Re: DDD correctly emulated by HHH is correctly rejected as non-halting V2

Am Wed, 31 Jul 2024 12:28:38 -0500 schrieb olcott:

On 7/31/2024 2:36 AM, Mikko wrote:

On 2024-07-16 18:18:07 +0000, olcott said:

On 7/16/2024 2:57 AM, Mikko wrote:

On 2024-07-15 13:43:34 +0000, olcott said:

On 7/15/2024 3:17 AM, Mikko wrote:

On 2024-07-14 14:50:47 +0000, olcott said:

On 7/14/2024 5:09 AM, Mikko wrote:

On 2024-07-12 14:56:05 +0000, olcott said:

If the function called by DDD is not part of the input then the
input does not specify a behaviour and the question whether DDD
halts is ill-posed.

We don't care about whether HHH halts. We know that HHH halts or
fails to meet its design spec.
We are only seeing if DDD correctly emulated by HHH can can possibly
reach its own final state.

HHH does not see even that. It only sees whther that it does not
emulate DDD to its final state.

No. HHH is not judging whether or not itself is a correct emulator.

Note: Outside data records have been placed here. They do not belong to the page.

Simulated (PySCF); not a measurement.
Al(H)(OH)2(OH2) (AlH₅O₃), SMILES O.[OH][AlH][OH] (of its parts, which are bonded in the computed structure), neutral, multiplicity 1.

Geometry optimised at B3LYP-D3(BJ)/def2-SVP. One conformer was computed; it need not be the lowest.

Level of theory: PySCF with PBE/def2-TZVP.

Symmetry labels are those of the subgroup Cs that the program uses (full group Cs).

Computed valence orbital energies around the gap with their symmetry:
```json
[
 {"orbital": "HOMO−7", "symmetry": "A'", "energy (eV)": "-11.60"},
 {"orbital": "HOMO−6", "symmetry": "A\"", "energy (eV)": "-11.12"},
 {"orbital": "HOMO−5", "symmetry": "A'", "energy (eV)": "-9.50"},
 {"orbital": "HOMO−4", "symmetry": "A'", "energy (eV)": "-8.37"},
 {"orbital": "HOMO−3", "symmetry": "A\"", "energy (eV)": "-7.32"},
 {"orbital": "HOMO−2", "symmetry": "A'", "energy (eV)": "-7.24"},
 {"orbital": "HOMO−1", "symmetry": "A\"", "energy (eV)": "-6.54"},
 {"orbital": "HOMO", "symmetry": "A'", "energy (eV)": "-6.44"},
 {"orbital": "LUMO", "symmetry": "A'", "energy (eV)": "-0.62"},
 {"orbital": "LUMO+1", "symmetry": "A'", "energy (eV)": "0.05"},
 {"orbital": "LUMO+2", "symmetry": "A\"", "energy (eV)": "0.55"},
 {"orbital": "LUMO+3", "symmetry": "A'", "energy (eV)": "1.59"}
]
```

"HHH is correct when it gives the result it gives" lol

The semantics of the x86 instructions that emulates prove that its
emulation is correct.

Semantics of x86 language alone doesn't prove anything. Only a detailed
comparison of the emulator code to the x86 semantics may prove that.

*Infinite recursion behavior pattern*
An emulated sequence of instructions that has no conditional branch
instructions in this sequence is exactly repeated when it calls the same
function with the same parameters again.

Not the case here: as Mike pointed out, we are dealing with simulation,
not with calls. Furthermore, it is not the same function when the abort
is commented out or disabled by a static variable.

HHH continues to emulate DDD until DDD halts* or DDD proves that it must
be aborted. This proves that no emulated HHH can possibly return to any
emulated DDD, thus DDD never *halts.

If HHH is a decider, it halts, returning to DDD.

--
Am Sat, 20 Jul 2024 12:35:31 +0000 schrieb WM in sci.math:
It is not guaranteed that n+1 exists for every n.